Griff Jenkins has a blog, and it’s much funnier than mine

Excitable Fox News correspondent Griff Jenkins

Excitable Fox News correspondent Griff Jenkins

Those of you who relished Barney Frank’s health care town hall as much as I did might remember Griff Jenkins, the Fox News correspondent who narrated the event in a way that, um, confirmed the expectations of Fox News correspondents. Jenkins appears to be a rising star at Fox, and has been the network’s point-man for covering Tea Party rallies, the 9/12 march on Washington, and other carefully orchestrated spontaneous outbursts of populist dissent. After hearing his name, I initially assumed he was a biplane pilot in an educational children’s show. It turns out, though, that Griff Jenkins is a real person who actually does stuff, most of which is hilarious.

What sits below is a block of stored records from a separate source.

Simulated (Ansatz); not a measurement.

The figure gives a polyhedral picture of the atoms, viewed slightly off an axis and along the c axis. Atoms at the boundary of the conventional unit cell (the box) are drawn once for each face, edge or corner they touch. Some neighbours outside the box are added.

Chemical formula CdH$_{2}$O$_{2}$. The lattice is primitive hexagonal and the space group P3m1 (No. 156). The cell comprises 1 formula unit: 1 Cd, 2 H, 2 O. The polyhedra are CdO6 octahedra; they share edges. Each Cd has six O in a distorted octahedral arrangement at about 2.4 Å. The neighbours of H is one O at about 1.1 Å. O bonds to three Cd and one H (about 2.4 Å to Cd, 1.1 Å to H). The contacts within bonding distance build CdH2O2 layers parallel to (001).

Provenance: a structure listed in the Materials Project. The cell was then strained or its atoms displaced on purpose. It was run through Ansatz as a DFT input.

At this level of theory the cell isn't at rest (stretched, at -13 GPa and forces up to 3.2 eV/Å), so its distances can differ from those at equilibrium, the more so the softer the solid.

Primarily what he does is interpret real-world events in such a way as to conform to some sort of Griff Jenkins-concocted master narrative, whose relation to the truth is roughly the same as the Pope’s relation to a unicorn’s butthole. Here he is assuring us that the 9/12 march is A) completely real and B) totally diverse. “They’re old, they’re young, they’re black, they’re white,” Jenkins says, standing in front of roughly 500 old white people. Jenkins represents the next step in Fox News’s transition to an openly partisan, Entertainment Tonight-style format, in which events are treated like celebrities to which the Fox audience already has a defined relationship, and ol’ Griff is just very excited to meet them. “This is an uprising,” he says at about the :43 mark. “We are at the beginning of a political movement.” That’s why Fox News is the most highly-rated network, right there. Other 24-hour news outlets content themselves with reporting on the past and present, but Griff Jenkins reports on the goddamn future.

Maybe it’s that wonderful name, but I can’t really get mad at him. Perhaps, as Gawker suggests, it’s because he is calculated to appeal to hipsters, although that conjecture seems based entirely on his plastic-frame glasses and his vaguely droopy hair. Perhaps it’s because, when listening to others, his face gradually takes on the expression of a big dog watching television. Mostly, though, Griff Jenkins is bizarrely likable because he is so happy about everything. Even when he’s spouting vindictive nonsense—as when he encountered a picture of Barack Obama riding a bicycle, demanded to know where he was going, then answered his own question by suggesting that he was going to “buy a pocket protector for his nerd pencils”— he does it with an excitement that borders on euphoria, as if he is surprised to find himself on television. That’s pretty much an illusion. Before his gig at Fox News, Jenkins worked as a producer on Tony Snow’s radio show, and on Oliver North’s, which means he’s essentially an old pro at this point. It also means he’s spent a lot of time around men who can charitably be described as professional liars. Let’s not forget, while we’re talking about journalistic pedigrees, that North was convicted of obstructing a congressional inquiry.

To spend one’s life in the company of such men while simultaneously pursuing a career as a news reporter is to incur a titanic amount of cognitive dissonance, and it’s probable that Griff Jenkin’s mind is under enormous pressure. If his blog is any indication, Jenkins’s psyche is holding up like a peanut butter and jelly sandwich. The basic thrust of his argument—which, as near as I can tell, constitutes his sole blog entry—is that the economic meltdown isn’t so bad, because look at all the amazing stuff we’ve developed since 1980. After pointing out that “some in the media” have accused President Obama of waging a campaign of media terror to frighten the American people into supporting his economic stimulus package, he strikes an optimistic note: “Call me crazy,” Jenkins says, “but no matter how bad life ever got growing up, my mother always consoled me that ‘the sun will still come up’ tomorrow. And fortunately, she was right.” Griff Jenkins, you are crazy. While I am extremely glad that his mother was correct in her prediction that the sun would come up, I’m not sure if continued solar existence is our primary concern in the real estate/stock market/banking industry collapse. By way of cheering us up, Jenkins then presents a list of ten inventions since 1980 that make modern life bearable. Number 10 is “artificial hearts” and Number 5 is “DVDs.” His number-one marvel of the contemporary world is “a Starbucks on every corner,” finally answering the perennial question, “Who actually wants that?”

Griff Jenkins actually wants that, and somehow I believe that he actually wants whatever bizarro world he’s narrating for Fox, too. In a network of cynical panderers, Griff Jenkins is happily slurping down a second helping of Kool-Aid. He’s like those poor kids you see in footage of Tea Party rallies: too young and faithful to have arrived there of his own volition, and too happy to be part of something to consider the hideous mechanics of what he’s actually participating in. Griff Jenkins never had a chance.